Pensions can be one of the most valuable matrimonial assets, and they can be complicated to deal with on a divorce because each pension is different, with its own set of scheme rules and varying contributions.
So, it's important to seek legal advice. This will inform you on how each pension may be treated in divorce. You can then consider how this affects the pension element of the divorce settlement you reach and your long-term financial security.
How are pensions treated on divorce?
The starting point of a divorce is the sharing of matrimonial assets, including pensions. Pensions can be overlooked during divorce – particularly when you aren't close to retirement age. But they can be one of the largest assets in your case. You may be tempted to focus on tangible assets like a house or car, but it's also important to consider your future financial planning after separation, including what you'll do on retirement.

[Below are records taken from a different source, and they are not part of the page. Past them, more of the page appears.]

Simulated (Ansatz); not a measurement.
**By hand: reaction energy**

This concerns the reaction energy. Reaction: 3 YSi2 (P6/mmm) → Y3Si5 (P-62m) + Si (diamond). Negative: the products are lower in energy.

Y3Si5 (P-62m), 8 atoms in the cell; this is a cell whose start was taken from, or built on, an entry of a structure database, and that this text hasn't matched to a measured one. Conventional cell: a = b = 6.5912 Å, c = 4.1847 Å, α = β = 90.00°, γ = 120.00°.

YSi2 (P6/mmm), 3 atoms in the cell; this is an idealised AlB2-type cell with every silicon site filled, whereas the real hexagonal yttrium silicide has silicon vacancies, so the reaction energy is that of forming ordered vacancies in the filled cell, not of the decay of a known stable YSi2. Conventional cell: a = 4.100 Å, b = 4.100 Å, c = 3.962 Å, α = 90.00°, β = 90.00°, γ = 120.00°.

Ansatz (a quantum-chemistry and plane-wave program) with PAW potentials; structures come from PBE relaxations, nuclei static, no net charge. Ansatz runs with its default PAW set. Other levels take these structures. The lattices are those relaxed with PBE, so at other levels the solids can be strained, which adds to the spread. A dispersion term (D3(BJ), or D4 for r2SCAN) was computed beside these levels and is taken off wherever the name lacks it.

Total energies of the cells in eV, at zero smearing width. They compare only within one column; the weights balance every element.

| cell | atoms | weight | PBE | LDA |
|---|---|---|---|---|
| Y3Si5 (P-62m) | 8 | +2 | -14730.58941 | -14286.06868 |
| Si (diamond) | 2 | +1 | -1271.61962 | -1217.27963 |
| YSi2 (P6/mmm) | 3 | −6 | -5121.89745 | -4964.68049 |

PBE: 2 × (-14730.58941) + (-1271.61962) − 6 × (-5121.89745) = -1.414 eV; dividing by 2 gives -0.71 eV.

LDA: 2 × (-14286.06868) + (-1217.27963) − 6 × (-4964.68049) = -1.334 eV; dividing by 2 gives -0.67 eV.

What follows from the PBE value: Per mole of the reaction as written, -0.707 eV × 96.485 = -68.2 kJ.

Our lawyers are experienced in working alongside Pensions on Divorce Experts (PODEs) to obtain reports for our clients, explain what they mean, and use the information to reach a settlement.
We regularly advise on the role of pensions and on how your pension can be considered within a wider financial settlement. Here are some examples of just some of the issues we help our clients with:
- Dealing with a range of pensions, including public sector pensions, SIPPs (Self Invested Personal Pension), defined benefit schemes, and defined contribution schemes.
- Advising clients on pensions abroad and how they can be considered within a settlement.
- Working with PODEs to fully understand pension arrangements before advising our clients on how the pensions should be considered within a settlement.
- Advising clients on the implementation of pension sharing orders.
- Advising clients on enforcement proceedings where an order has not been implemented.
- We're well known for our expertise in advising on pensions with an international dimension.